For most, the “American Dream” is a familiar credo that promises status, personal fulfillment and social escape. To go further, I’d suggest it’s a gilded notion that implies any given individual, regardless of demographic, is afforded equal opportunity to achieve any level of personal success, given proper work ethic, merit and ambition.
I’ll jump straight to the point through the following, admittedly brutal cliché: “The American Dream” is nothing more than an aureate prospect of unsustainable decadence, and has appropriated itself to more resemble an “American Nightmare;” every lavish, heart-warming success story that transcends racial divides and shatters glass ceilings only serves to closet an institutional hegemony that keeps the rich, rich.
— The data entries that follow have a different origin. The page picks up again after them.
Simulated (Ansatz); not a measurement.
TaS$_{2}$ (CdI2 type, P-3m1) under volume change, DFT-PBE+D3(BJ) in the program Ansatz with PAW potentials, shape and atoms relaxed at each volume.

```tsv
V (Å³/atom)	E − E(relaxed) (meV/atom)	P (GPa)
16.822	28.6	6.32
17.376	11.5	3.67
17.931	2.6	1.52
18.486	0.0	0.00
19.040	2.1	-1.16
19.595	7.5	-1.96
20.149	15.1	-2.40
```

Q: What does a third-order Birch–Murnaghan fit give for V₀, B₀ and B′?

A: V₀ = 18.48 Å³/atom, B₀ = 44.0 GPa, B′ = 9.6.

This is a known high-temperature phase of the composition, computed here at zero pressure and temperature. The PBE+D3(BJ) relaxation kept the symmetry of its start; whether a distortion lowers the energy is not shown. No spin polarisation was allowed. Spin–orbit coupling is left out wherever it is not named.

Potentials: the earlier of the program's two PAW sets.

Such a sweeping, contrarian statement naturally needs to offer some form of concrete evidence, and while I could draw from numerous eclectic anecdotes as to _where_ the “American Dream” disappoints, I feel as though time is better served illustrating a particularly outrageous example that needs more public attention.
Such an example would be the steady, systemic criminalization of homelessness in some areas of the country. To some, that statement might appear as some twisted exaggeration, or perhaps an article ripped from the headlines of _The Onion_. Unfortunately, disbelief doesn’t necessarily change the facts of the matter.
Indeed, being down on your luck and lacking residence is a criminal act fully punishable by the law. Take the city of Columbia, S.C., for example. Columbia is a city with an abnormally high homeless population per capita, and the local city council felt the issue needed to be addressed. Naturally, one would assume they’d offer programs to put the homeless in temporary housing, offer educational and vocational resources, and so on. But no — the Columbia city council opted to amend the issue by _exiling the homeless to the outskirts of the city_. Indeed, [as a ThinkProgress article](http://thinkprogress.org/justice/2013/08/20/2496741/columbia-criminalize-homeless/) puts it, the homeless of Columbia “are facing an arduous choice; vacate downtown, or be arrested.”
The measure was enacted due to the notion that local Columbia businesses were at risk of losing potential revenue. The initiative operates on the premise that customers would avoid areas with homeless individuals in fear of assault or having to offer charity, and the measure operates by conducting a police presence around the commercial city center. The initiative also offers a “homeless hotline,” to which frustrated businesses and terrorized pedestrians can place their frenzied calls when they feel uncomfortable with the presence of the poor.
Of course, the measure couldn’t pass if there wasn’t some way of allocating the impoverished people to a separate space. The city has partnered with a local homeless shelter, to which arrested homeless individuals will be relegated. If that sounds fair, it isn’t. The homeless shelter has 240 beds, and as such can only accommodate a similar number of people, and it just so happens that the homeless population in Columbia is roughly 1,500. Oh, and it’s not your run-of-the-mill homeless shelter. The residents aren’t allowed to leave the premises, except by appointed van, and only under rare circumstance.
This presents the homeless in Columbia with two options: go to the city jail or go to the jail masquerading as a homeless shelter.
This isn’t some isolated case of backwards thinking. Criminalizing homelessness is a new legislative fashion, and has set up shop in cities like Miami, Palo Alto, Calif., and Tampa, Fla. More importantly, this isn’t necessarily a rare public sentiment. Indeed, poverty has always been pushed to the subconscious of the minds of many Americans. After all, there’s the American Dream: If Oprah or Marshall Mathers could flee the sluices of poverty, then why can’t any of the residents lacking residence in Columbia, S.C., do the same?
As MU students, there’s little we can do to immediately impact legislation miles away. However, it’s invariably important to keep our attitudes about those impoverished in check. Racial divides, glass ceilings and the wealth gap are very real social constructs with droves of empirical evidence supporting their function and their existence. Whenever we do find ourselves in positions of influence, let us keep in mind the need for appropriate action.